The climate of those times is difficult to recapture, but we should try. Laurence Gandar, legendary editor of the Rand Daily Mail, was pilloried (and finally dismissed) for progressive policies that included using the term “African” instead of “native”.

His newspaper openly supported the Progressive Party, but I have a memorandum in which he argued that it was simply not feasible to support the “radical” proposal of the Liberal Party for a universal franchise. The Rand Daily Mail was not a radical publication. “Public opinion”, meaning white opinion, would not stand for that.

When Brian Bunting, the communist editor of New Age, was banned from his work, the late Miles Brokensha and I (both of us then officials of the Cape Town branch of the South African Society of Journalists) tried in vain to garner support for him: we ended up sending a protest telegram to Vorster in our own names, a futile gesture. The press, owners, publishers, managers, journalists looked the other way. Public opinion, you understand, was a reality.

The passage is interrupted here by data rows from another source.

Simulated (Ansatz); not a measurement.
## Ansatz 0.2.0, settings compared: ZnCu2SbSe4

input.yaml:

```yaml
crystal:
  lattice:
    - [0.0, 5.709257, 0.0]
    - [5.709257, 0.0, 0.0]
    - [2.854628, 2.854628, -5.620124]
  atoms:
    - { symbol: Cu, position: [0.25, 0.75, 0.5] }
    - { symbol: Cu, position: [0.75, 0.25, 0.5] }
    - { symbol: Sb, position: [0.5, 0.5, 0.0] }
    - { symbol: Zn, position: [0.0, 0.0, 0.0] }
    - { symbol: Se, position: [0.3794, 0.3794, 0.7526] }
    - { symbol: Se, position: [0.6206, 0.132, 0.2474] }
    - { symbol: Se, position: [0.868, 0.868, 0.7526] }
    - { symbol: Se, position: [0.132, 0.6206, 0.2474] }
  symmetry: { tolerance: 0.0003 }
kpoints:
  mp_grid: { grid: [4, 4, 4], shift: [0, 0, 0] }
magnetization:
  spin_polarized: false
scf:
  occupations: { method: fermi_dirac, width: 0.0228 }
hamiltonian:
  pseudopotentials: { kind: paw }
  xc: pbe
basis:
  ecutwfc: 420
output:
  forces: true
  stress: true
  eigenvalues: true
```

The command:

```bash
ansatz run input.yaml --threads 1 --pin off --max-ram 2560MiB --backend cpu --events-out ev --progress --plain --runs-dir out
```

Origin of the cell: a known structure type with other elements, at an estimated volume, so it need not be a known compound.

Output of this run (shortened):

Compromise, and compromising behaviour, became the price of surivival. Years later I heard a Hungarian say that in the West to throw a stone was a political act; behind the Iron Curtain, it was a lamentable breakdown of self-discipline. I thought I understood what he meant. Those were the years when even the communist leaders fled in droves.

For many years after the closure of Contact and New Age, no alternative newspaper – not even The World – could survive, and it fell to the mainstream newspapers to manoeuvre and negotiate and strike deals, until at last sufficient political space had been opened for a new crop of alternative papers to emerge. It was in the dark years, say from the closure of New Age to the launching of The Weekly Mail, that the deadliest compromises were forged.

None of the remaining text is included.